Teal Linde, manager of the Linde Equity Fund
Focus: North American mid- and large-caps


MARKET OUTLOOK

Monetary stimulus has been a key factor supporting markets during most of the last decade. Every market decline has been met with more as central banks seem convinced a drop in asset prices will bring on recession. Markets have virtually always rallied when central banks purchased assets. Including dividends, the S&P has generated a 13.4 per cent annualized return over the last 10 years while the Japanese S&P/TOPIX 150 and the S&P Europe 350 delivered 9.2 per cent and 8.9 per cent respectively. Not bad when you consider annual real GDP growth never exceeded 3 per cent in the U.S., 2 per cent in Japan and 2.5 per cent in Europe since 2010. Canada generated almost identical economic growth as the U.S. but had one of the few central banks that didn’t aggressively intervene in markets and the TSX only generated a 7.2 per cent annualized return, including dividends.
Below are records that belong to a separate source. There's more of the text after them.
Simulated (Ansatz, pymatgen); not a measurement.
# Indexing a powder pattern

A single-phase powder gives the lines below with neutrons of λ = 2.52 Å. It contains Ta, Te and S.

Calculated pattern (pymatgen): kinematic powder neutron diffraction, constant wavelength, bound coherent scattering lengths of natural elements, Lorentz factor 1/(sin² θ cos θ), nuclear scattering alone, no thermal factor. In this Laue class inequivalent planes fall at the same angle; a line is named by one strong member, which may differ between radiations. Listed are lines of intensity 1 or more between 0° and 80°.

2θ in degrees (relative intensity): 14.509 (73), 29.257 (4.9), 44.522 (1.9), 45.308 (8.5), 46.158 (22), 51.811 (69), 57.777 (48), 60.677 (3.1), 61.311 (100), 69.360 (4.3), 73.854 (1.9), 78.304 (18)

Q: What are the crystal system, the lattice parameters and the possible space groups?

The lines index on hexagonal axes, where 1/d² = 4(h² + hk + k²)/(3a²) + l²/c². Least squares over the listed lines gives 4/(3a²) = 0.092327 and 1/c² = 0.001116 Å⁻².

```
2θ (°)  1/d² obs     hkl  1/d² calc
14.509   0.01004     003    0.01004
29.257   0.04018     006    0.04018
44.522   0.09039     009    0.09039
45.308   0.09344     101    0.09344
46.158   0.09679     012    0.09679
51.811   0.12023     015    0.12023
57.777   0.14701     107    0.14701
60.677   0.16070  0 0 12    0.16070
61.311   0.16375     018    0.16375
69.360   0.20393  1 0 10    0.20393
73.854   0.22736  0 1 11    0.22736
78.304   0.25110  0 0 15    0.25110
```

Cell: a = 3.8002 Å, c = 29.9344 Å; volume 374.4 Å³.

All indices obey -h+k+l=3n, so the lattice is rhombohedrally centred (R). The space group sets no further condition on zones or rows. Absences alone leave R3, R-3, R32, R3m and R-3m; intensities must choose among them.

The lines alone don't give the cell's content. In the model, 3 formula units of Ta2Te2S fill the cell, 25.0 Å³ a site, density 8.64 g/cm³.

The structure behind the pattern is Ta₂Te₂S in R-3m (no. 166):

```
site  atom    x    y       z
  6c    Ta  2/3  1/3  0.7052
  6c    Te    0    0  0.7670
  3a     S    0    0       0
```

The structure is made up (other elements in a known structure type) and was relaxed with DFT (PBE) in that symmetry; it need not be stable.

It is hard to explain how truly unusual it is for the Fed to be aggressively easing monetary policy with 3.5 per cent unemployment, inflation at around its 2 per cent target and virtually all U.S. government bond yields below 2 per cent. This has never happened before. All this stimulus is beginning to create distortions, including a surge in stock price-to-earnings ratios, record high household net worth to GDP ratios, four fifths of new publicly-listed companies being unprofitable, unprecedented U.S. corporate debt and even the Bank of Japan being the largest stock holder in that country.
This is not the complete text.